【Leetcode】115. Distinct Subsequences

Description:

　　Given two string S and T, you need to count the number of T's subsequences appeared in S. The fucking problem description is so confusing.

Input:

　　String s and t

output:

　　The number

Analysis:

　　It's a dynamic processing problem. I drew the dynamic processing of counting the seq numbers and then got the correct formula by guessing? :) Most times I work out the final formula by deducing! Then i back to think it's real sense in the problem.

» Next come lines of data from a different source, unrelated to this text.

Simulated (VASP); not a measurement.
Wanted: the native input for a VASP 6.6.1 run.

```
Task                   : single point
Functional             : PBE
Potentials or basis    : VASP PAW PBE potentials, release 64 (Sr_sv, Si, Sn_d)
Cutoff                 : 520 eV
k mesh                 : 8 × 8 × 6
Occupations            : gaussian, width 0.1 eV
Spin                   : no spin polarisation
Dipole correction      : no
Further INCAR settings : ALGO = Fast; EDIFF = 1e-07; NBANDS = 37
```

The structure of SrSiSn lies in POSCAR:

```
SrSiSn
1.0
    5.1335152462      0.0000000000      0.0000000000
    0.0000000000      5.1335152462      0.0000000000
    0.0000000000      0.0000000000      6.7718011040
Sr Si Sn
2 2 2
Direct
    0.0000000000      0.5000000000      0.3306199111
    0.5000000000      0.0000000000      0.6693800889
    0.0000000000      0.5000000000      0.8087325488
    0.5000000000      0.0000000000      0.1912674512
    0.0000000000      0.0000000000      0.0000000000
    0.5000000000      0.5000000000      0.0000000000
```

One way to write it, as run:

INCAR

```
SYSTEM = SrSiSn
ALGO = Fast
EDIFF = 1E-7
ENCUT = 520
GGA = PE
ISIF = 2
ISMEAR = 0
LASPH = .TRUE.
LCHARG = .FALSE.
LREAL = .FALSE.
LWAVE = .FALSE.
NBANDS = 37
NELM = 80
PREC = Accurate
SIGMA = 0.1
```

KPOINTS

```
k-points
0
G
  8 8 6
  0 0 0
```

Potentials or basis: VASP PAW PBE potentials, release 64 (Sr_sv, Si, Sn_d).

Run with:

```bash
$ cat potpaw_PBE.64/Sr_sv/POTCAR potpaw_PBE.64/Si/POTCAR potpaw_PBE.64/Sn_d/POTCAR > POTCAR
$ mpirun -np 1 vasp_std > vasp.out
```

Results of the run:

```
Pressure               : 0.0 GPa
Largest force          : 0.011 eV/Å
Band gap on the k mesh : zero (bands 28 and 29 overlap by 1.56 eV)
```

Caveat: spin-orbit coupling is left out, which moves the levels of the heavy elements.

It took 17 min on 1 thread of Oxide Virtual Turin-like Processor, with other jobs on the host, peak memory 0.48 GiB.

dp[i][j] represents the number of subsequences in string T (ending before index i) are appeared in string S (ending before index j). So, dp can be processed by the follow formula:

　　　　　　= dp[i][j-1] + dp[i-1][j-1] if s[j] == t[i]

　dp[i][j]

= dp[i][j-1] if s[j] != t[i]

BYT:

　　The fucking input size of test cases in serve are ambiguity! So if you create a 2-dimension array in defined size, you will be in trouble. Dynamic structures like vector will be better!

Code:

class Solution {
public:
int numDistinct(string s, string t) {
if(s.length() == 0 || t.length() == 0) return 0;
//int dp[50][10908];
vector<vector<int>> dp(t.length() + 1, vector<int>(s.length() + 1, 0));
dp[0][0] = (t[0] == s[0])?1:0;
for(int i = 1; i < s.length(); i ++){
if(s[i] == t[0]) dp[0][i] = dp[0][i - 1] + 1;
else dp[0][i] = dp[0][i - 1];
}
for(int i = 1; i < t.length(); i ++){
dp[i][i - 1] = 0;
for(int j = i; j < s.length(); j ++){
dp[i][j] = (t[i] == s[j])? (dp[i][j - 1] + dp[i - 1][j - 1]):dp[i][j - 1];
}
}
return dp[t.length() - 1][s.length() - 1];
}
};